Curious what your take on this thread is since I know you're a big fan of both:
http://forums.sherdog.com/threads/prime-kobe-or-prime-curry.3774377/
I think the answer is Curry.
Obviously, Kobe is the better athlete, and this gives him his two greatest strengths over Curry.
1. The ability to lock someone down one on one defensively, I understand the advanced metrics don't give Kobe much credit on the defensive end, but a Prime Kobe came up big shutting people down late in games all the time.
2. Kobe could get his shot off whenever he wanted, and that had it's drawbacks (because he took tons of shitty shots) but it also allowed his team to always have available buckets when the game got tight. Other teams didn't have that. I also realize Kobe is probably the most inflated "clutch" player of all time because of how much he missed game winning shots. But he did his most deadly work in the last 3 minutes, icing games before that last shot was needed.
You covered a lot of what makes Curry better, far more efficient, far better shooter, better play maker, and no player on the planet has a more chaotic impact on the game, and that's because if you aren't suffocating him all game he fucking kills you in 3 minutes.
But imagine this, imagine Curry on those early 00s Lakers teams. Any doubt at all that they aren't BETTER? I don't think so, Curry being the better shooter and play maker makes that team simply too much to handle. Add in that Curry is likely also a better teammate and you have a guy that probably doesn't clash with Shaq and also doesn't end up blowing up the team with off the court drama.

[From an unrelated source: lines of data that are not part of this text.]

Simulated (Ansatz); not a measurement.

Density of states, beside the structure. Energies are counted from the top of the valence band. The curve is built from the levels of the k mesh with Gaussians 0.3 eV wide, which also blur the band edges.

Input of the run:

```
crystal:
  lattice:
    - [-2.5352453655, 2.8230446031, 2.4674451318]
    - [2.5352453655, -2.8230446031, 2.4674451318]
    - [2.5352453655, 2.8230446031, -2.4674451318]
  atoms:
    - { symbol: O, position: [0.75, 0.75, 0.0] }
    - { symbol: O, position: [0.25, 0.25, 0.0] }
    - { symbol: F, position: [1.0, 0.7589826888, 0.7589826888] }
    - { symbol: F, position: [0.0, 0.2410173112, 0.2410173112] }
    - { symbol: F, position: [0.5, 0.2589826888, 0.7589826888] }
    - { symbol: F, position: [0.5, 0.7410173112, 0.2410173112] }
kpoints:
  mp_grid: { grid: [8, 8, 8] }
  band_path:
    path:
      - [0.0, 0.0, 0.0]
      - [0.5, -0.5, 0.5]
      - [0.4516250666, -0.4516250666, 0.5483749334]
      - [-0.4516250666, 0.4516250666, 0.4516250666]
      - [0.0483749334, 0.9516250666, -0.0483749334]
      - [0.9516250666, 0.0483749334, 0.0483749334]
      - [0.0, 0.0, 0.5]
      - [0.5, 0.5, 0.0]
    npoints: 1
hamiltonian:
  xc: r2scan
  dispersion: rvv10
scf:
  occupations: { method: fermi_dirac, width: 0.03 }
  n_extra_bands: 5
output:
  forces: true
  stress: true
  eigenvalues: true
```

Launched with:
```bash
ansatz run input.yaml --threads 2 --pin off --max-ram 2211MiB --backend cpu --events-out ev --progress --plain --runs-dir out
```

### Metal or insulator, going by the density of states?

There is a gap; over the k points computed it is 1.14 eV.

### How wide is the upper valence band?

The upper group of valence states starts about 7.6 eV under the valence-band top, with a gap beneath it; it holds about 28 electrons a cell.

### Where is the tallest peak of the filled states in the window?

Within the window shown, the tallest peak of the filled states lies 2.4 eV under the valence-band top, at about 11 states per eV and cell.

Obviously you need decent players on your team to win championships... and both have had them. In fact Pau was the better player in the 2010 season run, and had a claim to that finals MVP award as he was the more efficient of the two, Kobe shot 40% for the series and had twice the turnovers. But I feel like Curry is an easier fit in more systems. He just adds too much without taking anything away.
I know it’s not a popular opinion, and that’s no surprise, Kobe is Kobe after all. But you just can’t mess up taking the guy with 68% TS from 25ft from the hoop.